BP Plc and RWE AG changed the terms of two natural-gas production contracts in Egypt, ending a requirement that the government invest in developing offshore fields, the companies and Oil Ministry said.
BP and RWE’s oil and gas unit RWE Dea said they will pay royalties to Egypt’s government under revised terms for the North Alexandria and West Mediterranean Deepwater concessions. Egypt has the third-largest gas reserves in Africa after Algeria and Nigeria, with 77.3 trillion cubic feet at the end of 2009, according to London-based BP.
Production at the two fields is forecast to reach 1 billion cubic feet per day, with first gas expected in 2014, BP said in an e-mailed statement. RWE Dea, based in Hamburg, said in a separate statement that it will invest $3.6 billion in developing the fields in the West Nile Delta, 40 kilometers (25 miles) off Egypt.
“We used to have a production sharing agreement that said the state should invest,” RWE Dea Chief Executive Officer Thomas Rappuhn said in an interview in Cairo. “This has been changed. We pay royalties for what we have invested and produced,” he said, offering no details about the planned payments.
The Egyptian Oil Ministry said in a statement that both companies will make the investments necessary to develop the gas fields.
“The most important thing about the agreement is that it makes an obligation for the foreign partner to start output at a specific date and produce a certain amount,” Abdel Alim Taha, a senior Oil Ministry official, told reporters.

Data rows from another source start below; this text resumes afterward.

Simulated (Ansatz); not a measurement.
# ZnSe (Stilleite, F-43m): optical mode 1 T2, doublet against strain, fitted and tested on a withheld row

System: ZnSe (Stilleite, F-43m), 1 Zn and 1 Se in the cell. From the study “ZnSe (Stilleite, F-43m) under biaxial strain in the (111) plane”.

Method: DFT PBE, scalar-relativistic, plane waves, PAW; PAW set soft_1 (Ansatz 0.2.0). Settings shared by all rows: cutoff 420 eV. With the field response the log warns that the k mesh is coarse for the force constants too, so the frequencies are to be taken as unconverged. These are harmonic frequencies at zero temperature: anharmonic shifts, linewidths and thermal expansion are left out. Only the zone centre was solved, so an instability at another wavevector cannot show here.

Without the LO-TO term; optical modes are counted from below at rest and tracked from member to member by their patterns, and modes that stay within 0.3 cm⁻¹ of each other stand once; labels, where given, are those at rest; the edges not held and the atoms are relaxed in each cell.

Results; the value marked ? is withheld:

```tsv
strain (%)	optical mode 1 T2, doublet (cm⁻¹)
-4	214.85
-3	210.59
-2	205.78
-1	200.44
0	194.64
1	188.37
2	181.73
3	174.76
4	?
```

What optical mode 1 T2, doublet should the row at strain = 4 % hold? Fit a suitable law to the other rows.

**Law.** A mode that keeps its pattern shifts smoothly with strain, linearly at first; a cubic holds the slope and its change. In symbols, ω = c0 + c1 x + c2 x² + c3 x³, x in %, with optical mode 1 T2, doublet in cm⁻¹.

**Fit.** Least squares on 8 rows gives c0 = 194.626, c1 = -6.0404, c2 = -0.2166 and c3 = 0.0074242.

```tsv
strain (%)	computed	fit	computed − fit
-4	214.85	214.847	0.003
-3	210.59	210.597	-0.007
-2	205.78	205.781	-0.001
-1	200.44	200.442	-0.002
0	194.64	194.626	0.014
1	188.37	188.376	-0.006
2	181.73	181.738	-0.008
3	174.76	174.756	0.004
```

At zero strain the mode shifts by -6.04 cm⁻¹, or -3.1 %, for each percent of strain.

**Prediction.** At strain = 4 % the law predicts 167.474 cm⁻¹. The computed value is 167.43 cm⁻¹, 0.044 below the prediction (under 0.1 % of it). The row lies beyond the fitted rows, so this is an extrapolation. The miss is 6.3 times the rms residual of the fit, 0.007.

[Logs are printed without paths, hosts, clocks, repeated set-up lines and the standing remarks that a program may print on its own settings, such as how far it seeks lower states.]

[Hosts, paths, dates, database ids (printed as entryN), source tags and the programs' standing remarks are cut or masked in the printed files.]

BP has a 60 percent stake in the North Alexandria concession, with RWE Dea holding the remainder. The British company holds 80 percent of the West Mediterranean Deepwater concession and RWE Dea the rest. BP is the operator at both projects.
RWE AG is Germany’s second-biggest utility by revenue and market capitalization after E.ON AG. BP is Europe’s second- largest oil company by market capitalization behind Royal Dutch Shell Plc.